Chapter 5: Total War

Bill and Meta Juhnke lived their lives in a century of total war. They were born (1912 and 1916) shortly before the United States entered World War I. They were a young married couple when the world, hardly made "safe for democracy" by one great war, drifted into an even more devastating World War II (1938-45). And they died (1991 and 1996) at the end of a Cold War era that armed the nations with thousands of nuclear weapons that could destroy human civilization several times over. Although Bill was not caught in the military draft, warfare and its consequences affected him and his family at every stage of life. In the 1930s and 1940s he underwent a passage, typical of American peace advocates generally, from optimistic liberal hope for world peace to discouragement in the face of a world gone mad with war. For Bill it was part of a sobering transition from youth to middle age.

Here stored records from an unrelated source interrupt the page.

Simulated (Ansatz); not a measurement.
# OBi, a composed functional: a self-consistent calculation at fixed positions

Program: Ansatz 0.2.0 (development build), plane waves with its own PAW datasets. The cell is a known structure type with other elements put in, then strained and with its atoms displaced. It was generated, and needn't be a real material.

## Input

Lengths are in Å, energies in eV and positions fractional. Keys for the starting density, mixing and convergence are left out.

In their childhood years, Bill and Meta learned the Christian gospel of peace at the Eden Mennonite Church. In college, Bill's favorite teachers were strong spokesmen for peace in the "historic peace church" tradition: Maurice Hess at McPherson College, and Emmet Harshbarger and Ed. G. Kaufman at Bethel College. These men believed that the Christian peace witness applied to personal relations as well as international relations. In his history classes, Harshbarger assigned readings from "revisionist" historians Charles Beard and Harry Elmer Barnes. The "revisionists" argued that Germany was not solely responsible for the outbreak of World War I, that the punitive Versailles Treaty was a mistake, and that the United States had been drawn into the war by misleading propaganda and by the machinations of profit-seeking corporations. At Bethel College Bill was taught what he called "the position of Christian peace," a position shaped not only by Mennonite interpretations of the Bible and theology, but also by "revisionist" understandings of recent history and international relations.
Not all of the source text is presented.